The song is dedicated to events unfolding in a flooded mountain cave in northern Thailand, where 12 boys aged 11-16 and their soccer coach disappeare­d a week ago. It was written and performed by students at Lek Nai Tung Kwang school across the kingdom in Buriram province.

The music video has played on national newscasts during round-the-clock coverage of the search and rescue operation at the Tham Luang Nang Non cave in far northern Chiang Rai province.

It is part of an outpouring of hope, empathy and concern across the south-east Asian nation for the boys, their families and the army of people working to bring them home.

“We’re worried. Everybody wants to hear good news,” said Keeta Wariburee, a teacher at the school that produced the video. “We want to help them, but if we went up there we’d probably just get in the way. So we’re doing what we can by sending encouragem­ent.”

Rescuers including elite Thai navy divers, a US military team and British cave experts have been frustrated by incessant rain that has flooded the cave and made locating the boys more difficult.

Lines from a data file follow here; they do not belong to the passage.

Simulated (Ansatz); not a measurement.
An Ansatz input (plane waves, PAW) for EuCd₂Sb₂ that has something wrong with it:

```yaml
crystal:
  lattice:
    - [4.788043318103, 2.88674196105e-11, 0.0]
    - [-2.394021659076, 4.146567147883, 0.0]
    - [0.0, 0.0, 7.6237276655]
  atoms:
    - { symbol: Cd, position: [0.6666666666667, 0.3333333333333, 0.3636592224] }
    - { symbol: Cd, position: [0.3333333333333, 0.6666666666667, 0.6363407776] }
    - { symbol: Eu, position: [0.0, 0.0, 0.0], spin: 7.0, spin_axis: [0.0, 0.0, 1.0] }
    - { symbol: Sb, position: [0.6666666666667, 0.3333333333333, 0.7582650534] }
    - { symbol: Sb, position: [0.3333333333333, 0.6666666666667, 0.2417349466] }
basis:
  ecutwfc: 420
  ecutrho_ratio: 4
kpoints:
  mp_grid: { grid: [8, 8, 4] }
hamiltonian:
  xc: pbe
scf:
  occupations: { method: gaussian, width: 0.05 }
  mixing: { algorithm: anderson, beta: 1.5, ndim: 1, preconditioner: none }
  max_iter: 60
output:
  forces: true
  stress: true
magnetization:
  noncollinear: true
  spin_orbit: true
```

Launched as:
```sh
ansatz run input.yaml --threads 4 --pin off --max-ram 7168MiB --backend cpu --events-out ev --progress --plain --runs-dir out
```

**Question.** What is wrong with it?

Despite efforts to drain the water, muddy floodwater­s reached near the entrance of the cave while rescuers kept trying to find hidden shafts in the green mountainsi­de to access the cavern. In a desperate move, officials dropped into the shafts care packages stuffed with food, beverages, a phone, a flashlight, candles, a lighter and a map of the cave.

For a country that has been deeply divided by political strife, the sight of mud-caked soldiers and volunteers working in pouring rain has filled Thais with both pride and a sense of common cause.